Construction didn’t bind Dinkytown used bookstores

by Jennifer Niemela

In Dinkytown, paper is stronger than concrete.
Four small used bookstores in Dinkytown continue to thrive within a four-block area despite last year’s road construction that forced some national franchises out of business. One bookstore even opened on 14th Avenue in the midst of the construction that closed that street.
“I was nervous about opening a store on the wrong end of a dead-end street,” said Cummings Books owner Jim Cummings of his store that opened in November 1996. “But I’m growing. The response has been better than I hoped.”
Store owners attribute their survival during the year and a half of construction — during which Dinkytown lost mainstays like National Camera Exchange and Burger King — to a largely pedestrian audience that is willing to browse.
“We have a loyal clientele,” said Magus Books manager Julie Canny, who added that her store lost very little business during the construction.
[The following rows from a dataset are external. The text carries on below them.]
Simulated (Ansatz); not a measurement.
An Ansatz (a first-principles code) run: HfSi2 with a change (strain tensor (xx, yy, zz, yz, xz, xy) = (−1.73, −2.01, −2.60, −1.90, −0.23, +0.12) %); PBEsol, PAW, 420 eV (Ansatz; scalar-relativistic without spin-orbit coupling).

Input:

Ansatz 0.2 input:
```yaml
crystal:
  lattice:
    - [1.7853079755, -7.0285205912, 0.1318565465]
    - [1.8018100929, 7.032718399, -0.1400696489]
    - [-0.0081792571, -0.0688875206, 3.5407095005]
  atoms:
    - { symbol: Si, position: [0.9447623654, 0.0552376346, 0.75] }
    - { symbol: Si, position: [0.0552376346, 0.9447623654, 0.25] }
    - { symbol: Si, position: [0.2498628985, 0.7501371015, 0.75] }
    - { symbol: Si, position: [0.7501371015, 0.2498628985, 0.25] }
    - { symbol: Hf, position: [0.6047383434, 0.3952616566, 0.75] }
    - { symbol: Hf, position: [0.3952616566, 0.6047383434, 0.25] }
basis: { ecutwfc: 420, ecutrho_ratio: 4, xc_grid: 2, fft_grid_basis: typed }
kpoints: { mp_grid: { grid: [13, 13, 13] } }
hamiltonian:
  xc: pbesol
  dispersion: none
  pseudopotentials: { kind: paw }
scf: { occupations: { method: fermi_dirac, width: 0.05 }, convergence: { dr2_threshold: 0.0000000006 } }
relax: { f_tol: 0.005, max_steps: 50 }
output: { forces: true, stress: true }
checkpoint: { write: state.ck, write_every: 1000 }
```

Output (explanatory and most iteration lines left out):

Another reason for the success of the bookstores — all of which are owned independently — is the tenaciousness of small-business owners, Canny added.
“Failure is not an option,” she said. “We’re not owners of large chains. A lot of the businesses that folded were franchises.”
Ironically, the four Dinkytown bookstores don’t consider themselves to be competitors despite their close proximity to one another. Rather, store owners said there is a certain camaraderie between the stores.
“We’re sort of a family,” said Cummings. “We’re not competitive.”
One reason for the lack of competition between the stores is the nature of used bookselling. Each store reflects the interests of the owner and therefore merchandise doesn’t necessarily overlap like large chain stores often do.
For example, The Dinkytown Antiquarian Bookstore specializes in more expensive collectors’ editions, while Magus Books concentrates on new age and the occult.
English and composition teaching assistant Curt Leitz, who frequents Dinkytown’s used bookstores, said having four similar stores in such a small area is actually an advantage.
“People who would make the trip to shop used bookstores would want to browse,” he said. “You never know what you’re going to find; what you can’t find at one you might find at another.”
However, Dinkytown Antiquarian Bookstore owner Larry Dingman said the loss of franchise stores in Dinkytown hurts the bookstores because it cuts down on the number of potential customers.
“Businesses like National Camera Exchange brought people in from the outside,” he said. “They’d drive in and park at their meters for an hour and if they had time left over, they’d stop in here.”
But the student population continues to support the bookstores. In fact, independent booksellers, who provide much of the merchandise for used bookstores, target the Dinkytown area because they know there will always be a demand for books.
Book scout Bob Germaine, who buys books from estate sales and sells them to Cummings Books, said Dinkytown provides him with much of his business.
“Part of it is there’s a concentration of people who read near the University,” he said, adding that Cummings also pays him the best prices for his wares.
Book House employee Yanni Raptis, who has worked in used bookstores across the country, said Dinkytown’s student population needs used bookstores because they provide resources University bookstores might not. Books that are out of print that students might need for research are often easier to find at used bookstores than through the University.
“Students are the most important thing,” Raptis said. “We’re a lot more about texts than collectors’ items.”
Institute of Technology freshman John Krochak, who shops Dinkytown bookstores at least once a week, said used books are simply more affordable to students, so it follows that used bookstores would be successful in a campus setting.
“I don’t want to pay full price for a book. Like this book,” he said, holding a hardcover collection of Picasso paintings at Cummings Books. “It’s only $35, whereas full price it’d probably be $70.”
The informal atmosphere of small bookstores is another thing students appreciate, said Cummings, whose store is home to two cats and an aquarium.
Dingman concurred.
“There are always going to be students who enjoy dust-jacketed copies of Nadine Gortimer,” he said. “The bridges had to be fixed, but the stores geared toward students survived.”